Solar storms have been a frequent occurrence these past few months due to the Sun being at the peak of its 11-year solar cycle. Another batch of solar flares were sent hurtling towards the Earth from a sunspot on August 26, Friday. Spaceweather.com said in a statement, “Sunspot AR3089 is crackling with a series of intensifying M-class solar flares.” A huge solar flare was observed at 7:16 a.m. EDT, causing radio blackouts in Africa and Europe, according to NASA’s Solar Dynamics Observatory.

The National Oceanic and Atmospheric Administration (NOAA) has also warned that a strong solar flare which erupted from a recent Coronal Mass Ejection (CME) is expected to hit Earth today, August 29. Just last week, amazing auroras were captured by ESA astronaut Samantha Cristoretti.

What are solar storms?

Nasa says, “Solar storms are a variety of eruptions of mass and energy from the solar surface. Flares, prominences, sunspots, coronal mass ejections are the common harbingers of solar activity, as are plages and other related phenomena seen at other wavelengths. They all involve sudden releases of stored magnetic energy, which accelerates the hot gases near the surface or in the corona of the Sun. Sometimes these particles make it all the way to the Earth and beyond by flowing along the Sun’s magnetic field into interplanetary space. When the material collides with the Earth’s magnetic field and trapped radiation belts, it can dump particles into our upper atmosphere to cause the Aurora. The same ‘charged’ particles can produce their own magnetic fields which can modify the Earth’s magnetic field and affect compass readings. The changing magnetic fields can also ‘induce’ electricity in long pipelines, or produce electrical surges in our power grids leading to brown outs and black outs.”
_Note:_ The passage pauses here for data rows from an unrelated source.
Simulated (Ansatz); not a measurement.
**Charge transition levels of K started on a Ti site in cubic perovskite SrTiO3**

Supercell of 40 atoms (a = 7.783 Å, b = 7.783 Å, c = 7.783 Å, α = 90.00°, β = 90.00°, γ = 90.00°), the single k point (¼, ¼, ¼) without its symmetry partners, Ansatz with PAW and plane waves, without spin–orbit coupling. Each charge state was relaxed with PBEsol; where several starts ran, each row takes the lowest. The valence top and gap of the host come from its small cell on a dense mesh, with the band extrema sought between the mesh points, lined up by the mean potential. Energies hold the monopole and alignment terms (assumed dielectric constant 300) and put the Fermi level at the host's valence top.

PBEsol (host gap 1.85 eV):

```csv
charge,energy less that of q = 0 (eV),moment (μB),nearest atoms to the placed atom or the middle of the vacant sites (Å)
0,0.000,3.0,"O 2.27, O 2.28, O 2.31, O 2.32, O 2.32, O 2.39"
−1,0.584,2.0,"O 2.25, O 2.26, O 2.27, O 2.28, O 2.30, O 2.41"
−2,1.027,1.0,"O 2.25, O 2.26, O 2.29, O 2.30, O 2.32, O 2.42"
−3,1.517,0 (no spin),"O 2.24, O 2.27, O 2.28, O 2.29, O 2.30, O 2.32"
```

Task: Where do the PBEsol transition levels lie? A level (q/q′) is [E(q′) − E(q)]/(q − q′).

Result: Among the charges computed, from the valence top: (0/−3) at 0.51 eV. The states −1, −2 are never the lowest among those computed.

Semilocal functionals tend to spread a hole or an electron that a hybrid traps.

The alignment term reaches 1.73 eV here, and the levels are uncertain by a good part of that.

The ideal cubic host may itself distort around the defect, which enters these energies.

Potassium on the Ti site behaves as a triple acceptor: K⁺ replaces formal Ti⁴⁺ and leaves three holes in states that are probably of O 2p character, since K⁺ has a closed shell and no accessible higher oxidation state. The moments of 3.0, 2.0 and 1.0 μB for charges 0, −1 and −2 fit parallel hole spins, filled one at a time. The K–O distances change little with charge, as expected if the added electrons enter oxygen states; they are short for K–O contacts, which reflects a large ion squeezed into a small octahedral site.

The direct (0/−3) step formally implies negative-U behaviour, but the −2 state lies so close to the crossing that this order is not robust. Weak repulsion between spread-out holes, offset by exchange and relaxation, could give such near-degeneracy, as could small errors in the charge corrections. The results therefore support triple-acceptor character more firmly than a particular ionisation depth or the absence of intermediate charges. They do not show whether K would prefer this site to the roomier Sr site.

When a solar flare hits the Earth, the radio communications and the power grid is affected when it hits the Earth’s magnetic field. It can cause power and radio blackouts for several hours or even days. However, electricity grid problems occur only if the solar flare is extremely large.

On the other hand, solar storms cause an extremely beautiful night-sky phenomenon known as Auroras or Northern Lights, which attract astronomers, sky watchers as well as others with stunning streaks of colour across the night sky.

The frequency of solar flares is set to increase in the coming years as the Sun reaches the peak of its solar cycle, likely to be around 2025.